Higher education officials in Iowa talked about inconsistencies in the way the state’s universities enforce open records law, but they say those conversations are off limits to the public.
Earlier this year, The Iowa Independent reported that the University of Iowa and Iowa State University had disclosed different amounts of information to nearly identical records request. Asked for information about employees on paid leave, ISU offered dates of the leaves, salaries earned by those employees, and even general details about their violations. U of I, however, revealed far less: The number of faculty on paid leave and their aggregate salaries since being on leave.

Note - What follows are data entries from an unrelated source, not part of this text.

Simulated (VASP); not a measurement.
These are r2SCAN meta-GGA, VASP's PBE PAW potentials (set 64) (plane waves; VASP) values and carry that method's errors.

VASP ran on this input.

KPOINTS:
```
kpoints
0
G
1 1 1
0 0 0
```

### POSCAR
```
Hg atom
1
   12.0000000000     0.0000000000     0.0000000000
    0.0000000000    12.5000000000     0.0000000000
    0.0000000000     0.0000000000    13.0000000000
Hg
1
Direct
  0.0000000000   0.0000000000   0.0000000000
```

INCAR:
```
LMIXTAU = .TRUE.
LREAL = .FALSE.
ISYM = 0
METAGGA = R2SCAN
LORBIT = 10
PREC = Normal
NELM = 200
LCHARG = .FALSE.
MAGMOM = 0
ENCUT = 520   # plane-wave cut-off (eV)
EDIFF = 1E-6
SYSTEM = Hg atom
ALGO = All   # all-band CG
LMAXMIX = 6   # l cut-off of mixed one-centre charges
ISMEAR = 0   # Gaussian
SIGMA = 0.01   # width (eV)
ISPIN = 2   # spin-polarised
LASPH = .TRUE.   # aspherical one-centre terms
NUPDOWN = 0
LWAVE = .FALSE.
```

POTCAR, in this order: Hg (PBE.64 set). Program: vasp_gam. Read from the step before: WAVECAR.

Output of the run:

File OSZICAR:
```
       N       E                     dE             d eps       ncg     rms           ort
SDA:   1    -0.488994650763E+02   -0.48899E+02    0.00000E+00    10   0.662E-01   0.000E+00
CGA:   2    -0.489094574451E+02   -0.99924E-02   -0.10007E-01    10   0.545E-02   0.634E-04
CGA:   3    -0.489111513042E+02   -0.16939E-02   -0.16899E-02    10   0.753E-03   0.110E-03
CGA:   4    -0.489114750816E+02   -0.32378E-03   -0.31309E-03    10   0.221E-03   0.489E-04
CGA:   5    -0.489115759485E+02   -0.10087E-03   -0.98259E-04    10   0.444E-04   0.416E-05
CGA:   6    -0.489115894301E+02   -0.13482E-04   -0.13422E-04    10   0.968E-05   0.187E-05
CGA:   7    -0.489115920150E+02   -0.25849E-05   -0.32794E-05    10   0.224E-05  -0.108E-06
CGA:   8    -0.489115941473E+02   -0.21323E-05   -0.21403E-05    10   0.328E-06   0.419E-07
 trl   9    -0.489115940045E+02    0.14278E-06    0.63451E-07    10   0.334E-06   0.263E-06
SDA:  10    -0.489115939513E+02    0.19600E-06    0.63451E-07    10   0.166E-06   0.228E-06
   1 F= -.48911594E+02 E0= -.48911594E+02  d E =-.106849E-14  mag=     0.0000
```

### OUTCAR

E-mails obtained this week show that after The Iowa Independent’s inquiry Board of Regents General Counsel Tom Evans contacted U of I officials asking about their process for releasing information about employee paid leave:
Please advise the Board Office of your institutions procedures for tracking paid administrative leave for faculty and staff as well as open records protocol for release of information for faculty/staff (i.e. what data you release) on paid administrative leave.
U of I General Counsel Carroll Reasoner directed one of her staff lawyers to make contact with Evans, but the e-mails cut off there.
What officials said after that, staff members say, is not public information.
“It is a legal communication between General Counsel Evans and Counsel Porter and is privileged in its entirety,” Regents Assistant Counsel Aimee Clayton wrote in an e-mail.